2011-01-09 07:46:09

by Ben Greear

[permalink] [raw]
Subject: [PATCH] ath9k: Restart xmit logic in xmit watchdog.

From: Ben Greear <[email protected]>

The system can get into a state where the xmit queue
is stopped, but there are no packets pending, so
the queue will not be restarted.

Add logic to the xmit watchdog to attempt to restart
the xmit logic if this situation is detected.

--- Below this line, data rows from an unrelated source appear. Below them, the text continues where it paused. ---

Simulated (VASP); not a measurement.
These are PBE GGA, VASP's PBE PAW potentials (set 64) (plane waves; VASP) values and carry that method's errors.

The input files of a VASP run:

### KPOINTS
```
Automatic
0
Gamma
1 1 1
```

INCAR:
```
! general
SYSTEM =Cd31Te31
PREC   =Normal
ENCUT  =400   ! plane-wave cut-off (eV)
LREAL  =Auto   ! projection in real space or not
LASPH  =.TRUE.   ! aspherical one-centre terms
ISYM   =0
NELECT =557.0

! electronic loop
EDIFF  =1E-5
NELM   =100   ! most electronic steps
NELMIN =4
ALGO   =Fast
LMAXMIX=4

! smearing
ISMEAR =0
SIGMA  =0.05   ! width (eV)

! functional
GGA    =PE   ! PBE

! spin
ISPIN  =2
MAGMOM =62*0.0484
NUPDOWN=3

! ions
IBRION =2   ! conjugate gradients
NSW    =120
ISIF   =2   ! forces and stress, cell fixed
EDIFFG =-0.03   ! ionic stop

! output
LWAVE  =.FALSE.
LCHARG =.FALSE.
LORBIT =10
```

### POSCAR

Signed-off-by: Ben Greear <[email protected]>
---

NOTE: This is basically the same as a patch I posted
a day or two ago. It doesn't address the concern of the
reviewer who NACK'd it, but my system will not properly
transmit packets without this patch applied. I realize
this is a bit of a hack, but until we find and fix all
of the other bugs, I think this patch or something similar
should be applied.

Still, this patch should not be applied unless given positive
ACK by the ath9k developers.

:100644 100644 93209d6... ca9d0d3... M drivers/net/wireless/ath/ath9k/ath9k.h
:100644 100644 9e009cc... b0cb792... M drivers/net/wireless/ath/ath9k/debug.c
:100644 100644 d9a4144... 1b3a62c... M drivers/net/wireless/ath/ath9k/xmit.c
drivers/net/wireless/ath/ath9k/ath9k.h | 1 +
drivers/net/wireless/ath/ath9k/debug.c | 4 ++-
drivers/net/wireless/ath/ath9k/xmit.c | 57 +++++++++++++++++++++++++++-----
3 files changed, 52 insertions(+), 10 deletions(-)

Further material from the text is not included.